As the weather gets a little colder we’re all in need of some windsurfing inspiration, and today it’s coming from 70-year-old reader and windsurf addict Teena Gustafsson. We catch up with Teena to find out if anything will ever stop her windsurfing…
Date of Birth – 12th May 1944. My twin is older by 10 minutes.
It was my husband who started windsurfing first, way back in 1984 when our two boys were little. It p…….. me off because he was having all this free time enjoying himself with me left with the kids; I insisted on having a go, so it must have been in 1985. My husband was also rather concerned because I’m not really a swimmer, I only learned to swim a length when I was an adult! I had very limited time on the water because then he had to do the babysitting, but I persevered, and the first board was a ‘Wayler Gipsy’.

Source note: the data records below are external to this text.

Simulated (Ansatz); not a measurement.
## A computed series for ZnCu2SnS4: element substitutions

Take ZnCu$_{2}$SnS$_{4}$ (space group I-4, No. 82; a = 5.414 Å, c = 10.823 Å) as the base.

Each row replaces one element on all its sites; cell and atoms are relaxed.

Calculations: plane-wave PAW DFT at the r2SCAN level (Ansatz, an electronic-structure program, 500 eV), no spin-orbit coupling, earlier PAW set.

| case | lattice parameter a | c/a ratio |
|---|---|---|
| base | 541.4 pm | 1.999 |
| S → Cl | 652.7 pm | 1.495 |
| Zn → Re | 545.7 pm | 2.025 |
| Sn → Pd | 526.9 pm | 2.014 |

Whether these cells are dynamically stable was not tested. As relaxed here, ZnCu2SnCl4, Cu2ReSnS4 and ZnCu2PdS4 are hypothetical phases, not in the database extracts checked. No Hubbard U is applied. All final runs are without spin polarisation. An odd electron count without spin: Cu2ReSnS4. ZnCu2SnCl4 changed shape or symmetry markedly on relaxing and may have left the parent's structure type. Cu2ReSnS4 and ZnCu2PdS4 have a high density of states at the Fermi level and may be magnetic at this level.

One of my funniest memories windsurfing was when we were in Egypt (Port Safaga) on a windsurfing holiday in the 90’s, and I went out for a sail and went a long way out to an island (just can’t remember the name of it, but it’s just offshore). Anyway, as I approached on my board, I could see this group of people and as I landed on the shore they all came rushing up to me. It was a big group of Egyptian men, (apparently a local football team practising), and they all wanted to help and talk to me. They made me feel like a princess and I felt very special. They then were all solicitous and eager to help me get back on my board to sail away and watched as I left.
We have had some wonderful holidays sailing in France, we were in Carnac, but one of the worst places we went to was Marguerita in Venezuela. It was Christmas time, and the beach was crowded with holiday makers and they didn’t seem to understand they needed to get out of the way (or maybe it was us, getting in their way).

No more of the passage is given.